Sunday. An interesting piece about those transatlantic halfwit managers who think Ayn Rand counts as a thinker. Another echoey ethereal tune from the dolphins-will-help-us school of electronica. Swim in the river Tisza at dusk with Robin & Bela. I find later a small piece of volcanic glass hanging round my neck must have fallen into the oozing silt at the edge of the river after I got out. It survived the river but it's no longer on its string, and Robin says he glimpsed something stone-sized bouncing into the mud as I sat drying off. I feel oddly free of it.
Saturday. Doze at Robin's, read part of a short introduction to Kant, and battle in the heat of the studio with paper-folding and cutting. After he returns late from his cricket match across country, we chat in the darkened kitchen. He briefly mentions his artistic collaborator Barry's ghastly girlfriend in Berlin, apparently like "a yeti wearing glasses".

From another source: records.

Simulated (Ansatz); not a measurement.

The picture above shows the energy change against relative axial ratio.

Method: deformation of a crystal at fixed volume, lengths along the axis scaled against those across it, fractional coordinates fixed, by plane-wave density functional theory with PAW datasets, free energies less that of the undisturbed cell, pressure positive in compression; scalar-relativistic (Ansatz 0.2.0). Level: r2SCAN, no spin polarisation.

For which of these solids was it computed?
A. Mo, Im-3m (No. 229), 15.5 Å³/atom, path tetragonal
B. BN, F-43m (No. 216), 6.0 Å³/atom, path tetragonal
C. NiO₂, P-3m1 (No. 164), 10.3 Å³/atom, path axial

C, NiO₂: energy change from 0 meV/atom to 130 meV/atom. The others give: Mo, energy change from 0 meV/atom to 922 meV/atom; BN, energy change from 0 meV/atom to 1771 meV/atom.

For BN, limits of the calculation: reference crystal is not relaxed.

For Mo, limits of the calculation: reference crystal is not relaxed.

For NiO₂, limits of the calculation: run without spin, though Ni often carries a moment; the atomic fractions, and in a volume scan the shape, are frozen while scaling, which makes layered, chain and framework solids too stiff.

Friday. Lovely relaxing natter and drink at the fake Californian coffee house with Marion while we plan our joint assault on social media. On train to Kecskemet, when the ticket collector asks me to interpret, I meet a couple on their way to be part of Canada's national dragon boat team at an international championship in Szeged. I learn that 'rowing' is called 'paddling' when you face forwards. Robin & Letty pick me up from Lakitelek as dusk begins to fall. Letty tells us of a Hungarian girl in this week's news who spent weeks methodically sharpening her teeth until she could kill her Belgian husband by biting his neck - presumably the jugular. After a tasty dinner Robin & I drive out again around midnight to a nearby market town to pick someone up from police custody.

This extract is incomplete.